2005-03-12 11:56:14

by Junfeng Yang

[permalink] [raw]
Subject: [CHECKER] inconsistent NFS stat cache (NFS on ext3, 2.6.11)


Hi,

We checked NFS on top of ext3 using FiSC (our file system model checker)
and found a case where NFS stat cache can contain inconsistent entries.

Basically, to trigger this inconsistency, just do the following steps:
1. create a file A1, write a few bytes to it, so A1 is 4 words
2. create a hard link A2, pointing to A1
3. stat on A2. A2's size is 4 words
4. truncate A1 to a larger size, write a few bytes at the end. now it's
1031 words.
5. stat on A2. it's size is still 4 words, which should be 1031 words

We have a test case to re-create this warning. You can download it at
http://fisc.stanford.edu/bug16/crash.c. It includes some sudo commands
to mount nfs partitions, which you might want to change according to your
local settings.

cat /etc/exports shows:
/mnt/sbd0-export localhost(rw,sync)
/mnt/sbd1-export localhost(rw,sync)

Let me know if you have any problems reproducing the warning. We'd
appreciate any confirmations/clarifications.

-Junfeng



-------------------------------------------------------
SF email is sponsored by - The IT Product Guide
Read honest & candid reviews on hundreds of IT Products from real users.
Discover which products truly live up to the hype. Start reading now.
http://ads.osdn.com/?ad_id=6595&alloc_id=14396&op=click


2005-03-13 05:04:27

by Trond Myklebust

[permalink] [raw]
Subject: Re: [CHECKER] inconsistent NFS stat cache (NFS on ext3, 2.6.11)

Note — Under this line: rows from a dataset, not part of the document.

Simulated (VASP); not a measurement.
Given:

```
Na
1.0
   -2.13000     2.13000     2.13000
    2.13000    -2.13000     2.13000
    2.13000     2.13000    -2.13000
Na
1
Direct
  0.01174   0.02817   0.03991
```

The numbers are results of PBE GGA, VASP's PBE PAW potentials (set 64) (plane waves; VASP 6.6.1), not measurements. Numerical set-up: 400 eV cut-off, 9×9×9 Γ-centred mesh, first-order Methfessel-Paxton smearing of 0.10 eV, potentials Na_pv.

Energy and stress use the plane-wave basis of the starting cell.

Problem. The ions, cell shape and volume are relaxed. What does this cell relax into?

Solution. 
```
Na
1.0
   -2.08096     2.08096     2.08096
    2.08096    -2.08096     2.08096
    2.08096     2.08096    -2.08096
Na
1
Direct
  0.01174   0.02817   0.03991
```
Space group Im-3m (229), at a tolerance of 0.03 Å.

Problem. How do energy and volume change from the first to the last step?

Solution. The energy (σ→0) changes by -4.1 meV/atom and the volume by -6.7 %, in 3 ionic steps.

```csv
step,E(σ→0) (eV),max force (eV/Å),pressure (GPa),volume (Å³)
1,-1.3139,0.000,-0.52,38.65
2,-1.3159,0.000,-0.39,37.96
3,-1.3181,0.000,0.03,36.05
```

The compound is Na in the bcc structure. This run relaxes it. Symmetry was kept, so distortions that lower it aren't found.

lau den 12.03.2005 Klokka 03:56 (-0800) skreiv Junfeng Yang:
> Hi,
>
> We checked NFS on top of ext3 using FiSC (our file system model checker)
> and found a case where NFS stat cache can contain inconsistent entries.
>
> Basically, to trigger this inconsistency, just do the following steps:
> 1. create a file A1, write a few bytes to it, so A1 is 4 words
> 2. create a hard link A2, pointing to A1
> 3. stat on A2. A2's size is 4 words
> 4. truncate A1 to a larger size, write a few bytes at the end. now it's
> 1031 words.
> 5. stat on A2. it's size is still 4 words, which should be 1031 words
>
> We have a test case to re-create this warning. You can download it at
> http://fisc.stanford.edu/bug16/crash.c. It includes some sudo commands
> to mount nfs partitions, which you might want to change according to your
> local settings.
>
> cat /etc/exports shows:
> /mnt/sbd0-export localhost(rw,sync)
> /mnt/sbd1-export localhost(rw,sync)
>
> Let me know if you have any problems reproducing the warning. We'd
> appreciate any confirmations/clarifications.
>

This is a known problem. Turn off the (default - grrr) subtree checking
export option on the server, and it will all work properly. The subtree
checking option violates the NFS standards for filehandle generation in
so many ways, that it isn't even funny.

Cheers,
Trond

--
Trond Myklebust <[email protected]>



-------------------------------------------------------
SF email is sponsored by - The IT Product Guide
Read honest & candid reviews on hundreds of IT Products from real users.
Discover which products truly live up to the hype. Start reading now.
http://ads.osdn.com/?ad_id=6595&alloc_id=14396&op=click
_______________________________________________
NFS maillist - [email protected]
https://lists.sourceforge.net/lists/listinfo/nfs

2005-03-13 06:16:34

by Junfeng Yang

[permalink] [raw]
Subject: Re: [CHECKER] inconsistent NFS stat cache (NFS on ext3, 2.6.11)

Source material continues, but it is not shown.